# More automorphisms

1. Nov 20, 2004

### T-O7

Okay, so i'm having trouble understanding the following question:
Determine the group of automorphisms of $$S_3$$.

I understand that the automorphisms must match orders of the same element, and since there are three permutations of order 2 and two of order 3, there are 6 "possible" permutations. But I don't know where to go from here. I'm pretty sure there's a better way than to tediously go through all six possible automorphisms, and explicitly check whether each work or not. Am i missing something here?
(I mean, how do you know when you've determined the group?)

2. Nov 21, 2004

### matt grime

You only need to look at the elements of order two since you know where (123) goes once you know where (12) and (23) go - that is the point of automorphisms - and this doesn't involve much work.

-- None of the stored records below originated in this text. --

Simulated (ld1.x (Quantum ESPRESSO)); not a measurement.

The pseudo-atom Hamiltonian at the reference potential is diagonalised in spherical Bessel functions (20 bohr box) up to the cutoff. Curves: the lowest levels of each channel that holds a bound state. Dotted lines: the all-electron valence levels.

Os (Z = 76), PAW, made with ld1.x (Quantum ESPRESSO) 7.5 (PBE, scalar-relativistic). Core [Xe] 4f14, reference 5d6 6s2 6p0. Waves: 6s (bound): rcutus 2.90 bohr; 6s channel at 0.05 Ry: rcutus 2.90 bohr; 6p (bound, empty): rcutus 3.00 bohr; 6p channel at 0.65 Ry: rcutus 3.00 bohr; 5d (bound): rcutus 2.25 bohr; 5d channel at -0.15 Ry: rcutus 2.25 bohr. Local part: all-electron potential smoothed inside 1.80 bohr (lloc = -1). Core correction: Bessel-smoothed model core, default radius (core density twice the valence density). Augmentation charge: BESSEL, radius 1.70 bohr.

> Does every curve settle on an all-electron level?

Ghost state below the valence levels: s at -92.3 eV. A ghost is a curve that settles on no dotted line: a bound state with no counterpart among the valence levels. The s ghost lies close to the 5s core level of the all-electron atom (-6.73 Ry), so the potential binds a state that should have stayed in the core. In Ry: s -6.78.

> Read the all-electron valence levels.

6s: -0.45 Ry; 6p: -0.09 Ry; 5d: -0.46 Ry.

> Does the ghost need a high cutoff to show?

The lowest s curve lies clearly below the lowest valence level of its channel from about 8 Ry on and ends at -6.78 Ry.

Of course, you could just prove it has no outer automorphisms...

In this case, every permutation of the 3 elements of order two is an automorphism, obviously, and this determines every automorphism, equally clearly, and hence the group Aut(S_3) = S_3.

3. Nov 22, 2004

### matt grime

I was thinking that this may well need more explanation.

Every relabelling of the numbers 1,2,3 gives an automorphism of S_3 (and a relabelling of 1,..,n would give an automorphism of S_n). These correspond to the inner automorphisms - the ones where the group acts by conjugation. If you've done linear algebra it's a lot like a change of basis.

This tells us that there is a copy of S_3 inside Aut(S_3). Now all we need to do is show that Aut(S_3) has at most 6 elements and we are done.

Because S_3 has exactly 3 elements of order 2, and they generate S_3, then any permutation of them *might* be an automorphism, and any two automorphisms permute them in distinct ways, so there are at most 6 possible automorphisms, as we needed to show.

Hence S_3 <= Aut(S_3) <=S_3

so they are equal.

The reason I thought I needed to clarify this was that I suspected it wasn't clear why this didn't show that the Aut(S_n) was something that it wasn't.

It's important that n=3 here, so that all the elements of order 2 are of the same cycle type and generate the group.

In general there is always a map from G to Aut(G) given by $$x \to f_x$$ where $$f_x(y)=x^{-1}yx$$ is how the aut f_x acts on G.

Exercises:
1. Show this map from G to Aut(G) is a homomorphism
2. What is the kernel?
3. Hence conclude that when G=S_n it is an injection unless n=2

FACT it is an isomorphism on S_n except for n=2 and n=6.
Proof n=2 is easy since S_2 is abelian. n=6 is too hard for me to recall but essentially seems to be because 2*3=2+3+1. Have a look for a proof somewhere - there are some nice geometric ones available.